February 28, 2023

Introducing the Spin Python SDK

Joel Dice Joel Dice

python spin sdk

Introducing the Spin Python SDK

Back in December, we announced the Spin JavaScript/TypeScript SDK. Today, we’re pleased to announce an experimental SDK for another wildly popular programming language: Python.

In this post, we’ll look at how to build a serverless app using Python and deploy it to Fermyon Cloud in a few simple steps. Then, we’ll dig a bit deeper and use Pipenv to add a third party dependency, as well as take advantage of the SDK’s support for outbound HTTP requests and persistent key-value storage. Finally, we’ll peek behind the scenes at how the SDK translates Python code to WebAssembly, based primarily on the incredible work the CPython team has done to support WASI.

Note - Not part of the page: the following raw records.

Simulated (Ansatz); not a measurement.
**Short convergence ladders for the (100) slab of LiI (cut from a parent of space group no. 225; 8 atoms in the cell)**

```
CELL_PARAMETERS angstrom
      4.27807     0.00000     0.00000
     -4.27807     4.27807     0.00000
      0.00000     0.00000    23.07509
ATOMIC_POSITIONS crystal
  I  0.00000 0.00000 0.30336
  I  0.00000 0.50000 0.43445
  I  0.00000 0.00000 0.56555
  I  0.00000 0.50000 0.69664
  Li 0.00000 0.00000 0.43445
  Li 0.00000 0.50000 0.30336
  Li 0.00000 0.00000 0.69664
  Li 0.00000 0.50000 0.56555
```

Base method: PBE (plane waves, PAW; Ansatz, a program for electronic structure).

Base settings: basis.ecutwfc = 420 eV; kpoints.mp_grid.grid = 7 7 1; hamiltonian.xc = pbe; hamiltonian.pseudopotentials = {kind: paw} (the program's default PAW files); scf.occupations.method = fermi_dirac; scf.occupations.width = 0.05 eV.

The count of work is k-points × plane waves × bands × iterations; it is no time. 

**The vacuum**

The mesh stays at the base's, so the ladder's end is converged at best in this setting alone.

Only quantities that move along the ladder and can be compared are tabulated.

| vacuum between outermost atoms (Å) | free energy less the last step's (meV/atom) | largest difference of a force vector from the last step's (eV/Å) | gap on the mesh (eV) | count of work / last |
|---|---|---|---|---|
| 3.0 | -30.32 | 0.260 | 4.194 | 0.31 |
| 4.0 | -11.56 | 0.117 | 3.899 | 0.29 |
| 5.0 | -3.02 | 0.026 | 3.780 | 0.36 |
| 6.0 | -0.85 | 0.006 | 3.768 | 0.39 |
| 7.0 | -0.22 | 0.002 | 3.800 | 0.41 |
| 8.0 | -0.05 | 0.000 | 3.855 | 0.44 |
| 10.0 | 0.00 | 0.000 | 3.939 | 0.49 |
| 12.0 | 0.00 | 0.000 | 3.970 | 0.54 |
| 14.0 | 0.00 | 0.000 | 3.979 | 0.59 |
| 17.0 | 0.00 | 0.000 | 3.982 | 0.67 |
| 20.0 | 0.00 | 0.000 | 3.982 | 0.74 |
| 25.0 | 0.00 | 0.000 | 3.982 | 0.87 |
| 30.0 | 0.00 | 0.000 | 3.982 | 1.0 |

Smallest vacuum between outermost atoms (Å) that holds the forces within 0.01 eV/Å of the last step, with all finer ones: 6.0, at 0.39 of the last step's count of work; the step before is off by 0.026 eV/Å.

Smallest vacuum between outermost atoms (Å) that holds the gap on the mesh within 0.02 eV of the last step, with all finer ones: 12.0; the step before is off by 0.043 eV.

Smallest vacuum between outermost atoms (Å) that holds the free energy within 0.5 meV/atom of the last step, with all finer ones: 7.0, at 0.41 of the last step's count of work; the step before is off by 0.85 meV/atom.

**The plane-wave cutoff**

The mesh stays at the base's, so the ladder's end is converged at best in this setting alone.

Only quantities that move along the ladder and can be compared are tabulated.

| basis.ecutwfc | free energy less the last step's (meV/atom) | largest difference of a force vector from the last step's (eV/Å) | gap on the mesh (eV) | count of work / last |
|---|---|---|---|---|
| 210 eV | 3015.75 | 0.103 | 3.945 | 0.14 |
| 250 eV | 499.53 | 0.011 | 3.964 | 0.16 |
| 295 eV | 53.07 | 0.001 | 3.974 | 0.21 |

The Spin Python SDK consists of two parts:

  • A Spin plugin, called py2wasm, which takes a Python module and all its dependencies and produces a Spin-compatible WebAssembly module as output. You can install the plugin using spin plugin install py2wasm.
  • A Spin template for quickly starting a new Python-based Spin project. This can be installed using spin template install --git https://github.com/fermyon/spin-python-sdk.

Hello, World!

Let’s build a simple “hello, world” app starting with the http-py template.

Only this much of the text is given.